Monday, September 19, 2016

Detective Comics #328 (June, 1964)

"Gotham Gang Line-Up!"
Writer: Bill Finger
Pencils: Sheldon Moldoff
Inks: Joe Giella
Synopsis: Commissioner Gordon phones the Batcave on the new Hotline phone (who wired that thing anyway? Did Bruce Wayne hafta kill a phone company employee?) but the Dynamic Duo is off having an adventure in World's Finest so his tape recorder answering machine gets the call! I think this is meant to seem pretty high end and modern, since while commercial answering machines first became available in 1949, they were hella expensive and didn't really find mass use until the mid 80s.
Anyways, Alfred listens to the message, which explains that the "Tri-State Gang" (literally just a combine of the biggest mobs in three adjoining states) is meeting somewhere in Gotham and Batman should investigate. Y'know, because the GCPD has other shit to do than look into a major organized crime meet.

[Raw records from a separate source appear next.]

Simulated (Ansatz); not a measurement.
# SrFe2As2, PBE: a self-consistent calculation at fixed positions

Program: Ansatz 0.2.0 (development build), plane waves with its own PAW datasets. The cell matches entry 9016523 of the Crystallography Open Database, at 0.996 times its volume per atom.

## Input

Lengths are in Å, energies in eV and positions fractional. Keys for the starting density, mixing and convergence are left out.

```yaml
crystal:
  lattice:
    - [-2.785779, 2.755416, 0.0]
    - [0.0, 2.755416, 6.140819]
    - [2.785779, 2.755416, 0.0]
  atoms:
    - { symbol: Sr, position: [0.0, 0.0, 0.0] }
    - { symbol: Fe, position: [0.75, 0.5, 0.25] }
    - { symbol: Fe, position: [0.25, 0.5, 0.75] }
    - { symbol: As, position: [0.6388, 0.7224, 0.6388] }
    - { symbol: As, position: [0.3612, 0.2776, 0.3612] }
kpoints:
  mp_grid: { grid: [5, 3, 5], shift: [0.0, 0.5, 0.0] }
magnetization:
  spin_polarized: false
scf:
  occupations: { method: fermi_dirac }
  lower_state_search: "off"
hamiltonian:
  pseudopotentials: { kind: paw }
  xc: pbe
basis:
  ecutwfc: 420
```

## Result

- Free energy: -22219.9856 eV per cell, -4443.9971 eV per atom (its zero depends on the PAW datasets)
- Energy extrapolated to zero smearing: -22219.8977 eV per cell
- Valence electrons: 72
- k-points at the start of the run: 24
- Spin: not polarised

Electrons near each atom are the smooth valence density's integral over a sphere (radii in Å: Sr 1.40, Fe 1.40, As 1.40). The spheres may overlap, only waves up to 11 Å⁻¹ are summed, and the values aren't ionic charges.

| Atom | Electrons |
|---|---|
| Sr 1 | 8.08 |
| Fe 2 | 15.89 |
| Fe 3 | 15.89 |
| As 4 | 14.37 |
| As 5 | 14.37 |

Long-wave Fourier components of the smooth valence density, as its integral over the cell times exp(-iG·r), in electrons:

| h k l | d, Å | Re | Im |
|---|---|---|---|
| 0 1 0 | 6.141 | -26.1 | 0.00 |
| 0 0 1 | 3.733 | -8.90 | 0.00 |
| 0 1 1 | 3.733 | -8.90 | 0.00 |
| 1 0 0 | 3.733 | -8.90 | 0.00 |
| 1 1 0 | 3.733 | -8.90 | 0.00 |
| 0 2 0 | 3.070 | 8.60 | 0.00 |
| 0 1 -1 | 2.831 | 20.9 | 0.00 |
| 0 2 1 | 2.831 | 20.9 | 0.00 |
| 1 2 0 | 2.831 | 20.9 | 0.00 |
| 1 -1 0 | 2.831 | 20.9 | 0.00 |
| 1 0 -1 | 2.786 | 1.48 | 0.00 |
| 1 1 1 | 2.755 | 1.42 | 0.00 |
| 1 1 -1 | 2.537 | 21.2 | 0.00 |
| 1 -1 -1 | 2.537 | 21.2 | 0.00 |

Anyways, since the masters are away, Alfred figures he'll get some of the legwork done in advance by looking into their one lead on the Tri-State Gang, a guy named Paul Pardee. Alfred goes to Pardee's suburban home on a motorcycle and tails him as he leaves...
Batman and Robin get home and find a "left to follow a mobster, back soon" note from Alfred and get worried. They take the new Batmobile to Pardee's home, and then track Alfred's motorcycle using the infrared trail that it left behind which is illuminated by the Batmobile's headlights (an old-school Bat-Family trick dating back to the Golden Age!)
It leads to the "Old Gotham Prison" which has been "deserted for years". See, this is what happens when you leave old buildings like that lying around, they turn into criminal hideouts...
With the Dynamic Duo deducing that Alfred is a prisoner inside, they attempt to sneak inside, but the prison is wired with cameras being watched live by the members of the Tri-State Gang inside, who have indeed captured Alfred. Thanks to various traps set by the gangsters on the entrances, the Dynamic Duo are easily (perhaps too easily) captured, and then lined up in the prisoner line up in a panel which provides the inspiration for the Carmine Infantino cover of this issue. Which, in typical Silver Age DC fashion, has very little to do with the story at all and is mostly there for its "wtf" quality that intrigues you to buy the issue. 
As is, it's merely a setting as the criminals argue which of them should have the privilege of killing Batman and Robin. Ultimately the "chairman" of their group solicits each of them to plead their case of why they deserve it most, and so each of the gangsters describe a past foiled crime in turn (including one that involves a foiled attempt to rob jewelry used in the filming of the 1963 Elizabeth Taylor Cleopatra movie, which is hilarious). Ultimately one guy wins because it was his brother who got the jailtime, so that makes it personal.
Amazingly, Batman gets to learn their ultimate scheme because he plays the "condemned man gets a last request" and the gangsters tell them they plan to steal secret buried pirate treasure that's on the outskirts of Colonial Gotham, that they learned about from an "authentic" map, but they have to do it tonight because a new building foundation is being started there tomorrow!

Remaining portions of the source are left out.